Dana Inc. has signed an agreement to merge with the Driveline division of UK-based automotive system supplier GKN plc to create Dana plc, a global provider of driveline systems, in a move that will position it for the vehicle electrification market.

GKN Driveline is based in the United Kingdom and produces constant-velocity jointed driveshafts, all-wheel-drive systems, and electrified driveline solutions. The transaction also includes GKN's Off-Highway Powertrain Services business, which serves the off-highway power delivery and service market.

GKN Driveline has around 35,000 employees globally with operations in 23 countries and has 61 manufacturing locations, including one of the largest driveline businesses in China via its joint venture, Shanghai GKN Huayu Driveline Systems (known as SDS).

With sales of around $13.4 billion, the new company will become a global leader in vehicle drive systems across light vehicle, commercial, and off-highway markets.

Dana plc will also be well-positioned for the vehicle electrification market with its core eDrive technology portfolio, according to the company. The deal also solidifies Dana’s presence in key markets, such as China.

"This transformative and strategic transaction solidifies Dana as a world leader in vehicle drive systems and establishes a leading position in electric propulsion, which we see as the future of vehicle drivetrains," said James Kamsickas, president and CEO of Dana.

The combined company will be based in the United Kingdom as Dana plc and will continue to trade on the New York Stock Exchange under the ticker symbol DAN.

The deal includes $1.6 billion in cash proceeds to GKN plc, the assumption of approximately $1 billion of net pension liabilities, and 133 million new Dana plc shares issued to GKN's shareholders, valued at approximately $3.5 billion (based on Dana's share price as of March 8, 2018). Under terms of the agreements, Dana shareholders will own approximately 52.75% of the company with GKN shareholders owning 47.25%.

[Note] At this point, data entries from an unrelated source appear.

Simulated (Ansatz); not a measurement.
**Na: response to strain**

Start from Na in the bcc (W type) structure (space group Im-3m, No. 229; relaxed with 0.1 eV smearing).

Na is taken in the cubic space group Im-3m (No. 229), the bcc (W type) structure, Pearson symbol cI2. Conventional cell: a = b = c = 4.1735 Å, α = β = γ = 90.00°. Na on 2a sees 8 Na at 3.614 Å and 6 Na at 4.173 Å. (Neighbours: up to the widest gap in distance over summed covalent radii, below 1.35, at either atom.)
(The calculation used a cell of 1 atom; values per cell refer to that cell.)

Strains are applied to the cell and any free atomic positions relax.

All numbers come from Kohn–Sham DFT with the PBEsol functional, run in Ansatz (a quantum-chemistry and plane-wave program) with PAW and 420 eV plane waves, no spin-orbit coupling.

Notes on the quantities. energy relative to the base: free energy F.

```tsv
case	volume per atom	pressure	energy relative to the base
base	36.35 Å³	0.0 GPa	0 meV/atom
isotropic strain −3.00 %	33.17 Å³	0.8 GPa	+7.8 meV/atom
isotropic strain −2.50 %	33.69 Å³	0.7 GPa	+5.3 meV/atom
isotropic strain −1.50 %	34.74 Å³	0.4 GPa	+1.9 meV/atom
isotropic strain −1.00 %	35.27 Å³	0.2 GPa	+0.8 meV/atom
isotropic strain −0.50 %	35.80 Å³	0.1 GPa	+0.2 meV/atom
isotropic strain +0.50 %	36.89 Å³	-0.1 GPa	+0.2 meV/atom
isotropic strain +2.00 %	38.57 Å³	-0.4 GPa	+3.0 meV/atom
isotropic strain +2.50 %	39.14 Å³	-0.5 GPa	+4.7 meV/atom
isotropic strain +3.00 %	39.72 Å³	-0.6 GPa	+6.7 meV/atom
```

"We believe this transaction will result in a much stronger Dana, both strategically and financially, by taking advantage of the combined company's global scale, technology leadership, strong balance sheet, and attractive cash flow profile," said Jonathan Collins, executive vice president and chief financial officer of Dana. "In the near term, we expect our business to achieve best-in-class returns on capital and continue on the path to an investment grade credit profile."

Dana expects to complete the transaction, which is subject to shareholder and customary regulatory approvals, in the second half of 2018.